Thoughts this holiday season...
All roads lead to South Philly...some are just a little dumber than others
Is it just me, or is the head of the Philadelphia chapter of the NAACP a moron that obviously A) Knows nothing about football? B) Is the worst sort of racist that has no place in a civil and human rights organization?
To intimate that Donovan MacNabb is a traitor to his race for being a pocket passer is tantamount to calling Doug Flutie black because he likes to scramble.
The man needs a career change...forced on him if necessary.
For $12 mil I'd work for the Yanks too...
Yeah, it's sacrilege for a dyed in the red wool fan like me, but this isn't about Damon screwing the Sox (he didn't - he took the money and the Sox didn't get him when they could have, nor did they offer him comparable money), or about the Yanks doing it either. This is about the Sox putting the ball on the ground like Chris Simms in a Foxboro backfield...speaking of which...
The Monsters of the Midway, The Killer Bees, The Big Blue Wrecking Crew, the Steel Curtain, The Purple People Eaters...and the Patriots...
In the history of the National Football League defense after dominant defense has made a name for itself...well, a nickname at least. There was the Steel Curtain in Pittsburgh, Doomsday D in Dallas...the list goes on. These were championship caliber defenses. The players and schemes dominated opponents, propelling the respective teams into the big game - often key components in who hoisted the Lombardi Trophy.

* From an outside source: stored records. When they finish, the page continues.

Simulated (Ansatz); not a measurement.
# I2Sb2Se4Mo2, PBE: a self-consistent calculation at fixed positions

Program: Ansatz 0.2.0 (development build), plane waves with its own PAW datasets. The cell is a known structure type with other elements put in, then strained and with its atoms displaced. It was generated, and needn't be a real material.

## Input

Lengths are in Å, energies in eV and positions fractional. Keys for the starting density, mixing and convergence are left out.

Of the great defenses that were dubbed with a nickname, only the Purple People Eaters in Minnesota never held the trophy, but they made it to four Super Bowls in the 1970's. They were tough, strong and dominant. They were loaded with players that would eventually be enshrined in Canton. It is one of the common threads between all of these squads.
Since 2001 no team has won more post season contests than the New England Patriots, no team is wearing more championship jewelry...and nobody has come up with a nickname that has stuck. There were efforts to call the unit The Homeland Defense, but it never stuck (thank god).
Somehow, a nickname doesn't fit with a Belichick coached team, and maybe it just doesn't fit the time. Most of those units of yore had players that spent their entire careers with the team and the units were together for multiple years - Jack Hamm, Joe Green, Jack Lambert were just some of the players that stayed together for the better part of the 70's on the Steel Curtain.
The Patriots starting backfield for the 2001 Superbowl - Ty Law, Otis Smith, Tebucky Jones, and Lawyer Milloy. Last year - Randall Gay, Asante Samuel, Rodney Harrison, and Eugene Wilson. Sure, Tedy Bruschi, Richard Seymour, Mike Vrabel, and Willie McGinnest were starters on all of those teams, but gone are major contributors and/or starters Keith Traylor, Bobby Hamilton, Ted Johnson, Ty Law, Lawyer Milloy, Tebucky Jones, Otis Smith, Terrell Buckley, Victor Green, Ted Washington, Antwan Harris, Roman Phifer, and Greg Spires. None of the teams of the 70's ever had to deal with that sort of turnover in a four season span. As such, there is no identity to be built over a span of time as a team, only over a season.
After ten games of searching for their identity, the Patriots look like they could be one of the most dangerous teams going into the AFC draw for the playoffs.
Pity the Jets, for Belichick doesn't believe in resting his starters, and the starters are just finding their stride. Notify Bollinger's next of kin, Bruschi, Colvin, Vrabel, and McGinnest will be introducing themselves on Monday. There will be no nicknames.